I can't seem to get libxml2 to properly parse DTD from memory: the DTD contains references to external XHTML entities pointing to w3c.org. The links are working, the browser loads the content from them just fine. However, libxml2 reports failures to load HTTP resource even though returning the successful status from xmlIOParseDTD
function.
Here's the minimal test to reproduce the problem:
#include "libxml/xmlreader.h"
#include <string>
#include <fstream>
#include <iostream>
int main()
{
// Read DTD from file
std::ifstream f;
f.open("enml2.dtd");
if (!f.is_open()) {
std::cerr << "Can't open enml2.dtd file" << std::endl;
return 1;
}
std::string enml;
std::string line;
while(getline(f, line))
{
enml += line;
}
f.close();
// Init parser options
xmlInitParser();
xmlSubstituteEntitiesDefault(1);
xmlLoadExtDtdDefaultValue = 1;
// Parse DTD from memory
xmlParserInputBufferPtr pBuf = xmlParserInputBufferCreateMem(enml.c_str(), enml.size(),
XML_CHAR_ENCODING_UTF8);
if (!pBuf) {
std::cerr << "can't allocate input buffer for dtd validation" << std::endl;
return 2;
}
xmlDtdPtr pDtd = xmlIOParseDTD(NULL, pBuf, XML_CHAR_ENCODING_UTF8);
if (!pDtd) {
std::cerr << "can't parse dtd from buffer" << std::endl;
return 3;
}
std::cout << "Successfully parsed DTD" << std::endl;
xmlFreeDtd(pDtd);
return 0;
}
The mentioned enml2.dtd
file can be downloaded from here: http://xml.evernote.com/pub/enml2.dtd
Build (on Linux in my case):
g++ -I/usr/include/libxml2 main.cpp -o libxml2-test -lxml2
Run:
./libxml2-test
I/O warning : failed to load HTTP resource
n 1 for XHTML//EN" "http://www.w3.org/TR/xhtml1/DTD/xhtml-lat1.ent">%HTMLlat1;
^
%HTMLlat1;
^
I/O warning : failed to load HTTP resource
for XHTML//EN" "http://www.w3.org/TR/xhtml1/DTD/xhtml-symbol.ent">%HTMLsymbol;
^
%HTMLsymbol;
^
I/O warning : failed to load HTTP resource
for XHTML//EN" "http://www.w3.org/TR/xhtml1/DTD/xhtml-special.ent">%HTMLspecial;
^
%HTMLspecial;
^
Successfully parsed DTD
The used version of libxml2 is 2.9.1+dfsg1-3ubuntu4.4
, I'm on Linux Mint 17 (corresponding to Ubuntu 14.04).

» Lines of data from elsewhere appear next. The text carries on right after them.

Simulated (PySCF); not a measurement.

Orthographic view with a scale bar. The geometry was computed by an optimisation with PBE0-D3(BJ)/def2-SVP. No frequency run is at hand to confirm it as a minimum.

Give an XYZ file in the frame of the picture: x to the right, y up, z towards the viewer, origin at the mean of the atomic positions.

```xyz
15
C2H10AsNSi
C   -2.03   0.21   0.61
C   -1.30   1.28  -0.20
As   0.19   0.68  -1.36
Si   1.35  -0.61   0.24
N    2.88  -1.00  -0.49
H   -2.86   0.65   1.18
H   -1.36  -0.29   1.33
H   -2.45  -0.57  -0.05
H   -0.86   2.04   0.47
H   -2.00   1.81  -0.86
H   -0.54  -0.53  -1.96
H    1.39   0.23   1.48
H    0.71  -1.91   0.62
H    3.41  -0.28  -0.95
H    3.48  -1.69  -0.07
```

Upd.: I observe the same thing with libxml2 2.9.0 on OS X 10.9. Moreover, xmllint
command-line utility fails to fetch these external entries in precisely the same way as my example code, even if I use --loaddtd
option to explicitly allow the fetching of external DTD. Either I am really missing something about how it is supposed to work or I have encountered a bug of libxml2.
It appears the problem is not in libxml2 but in w3c site the reference to which is used by external entities in the dtd file in question. More details can be found in the answer to the similar question. I workarounded the problem by downloading the .ent
files from the links with the browser and including their whole contents into the dtd file instead of references.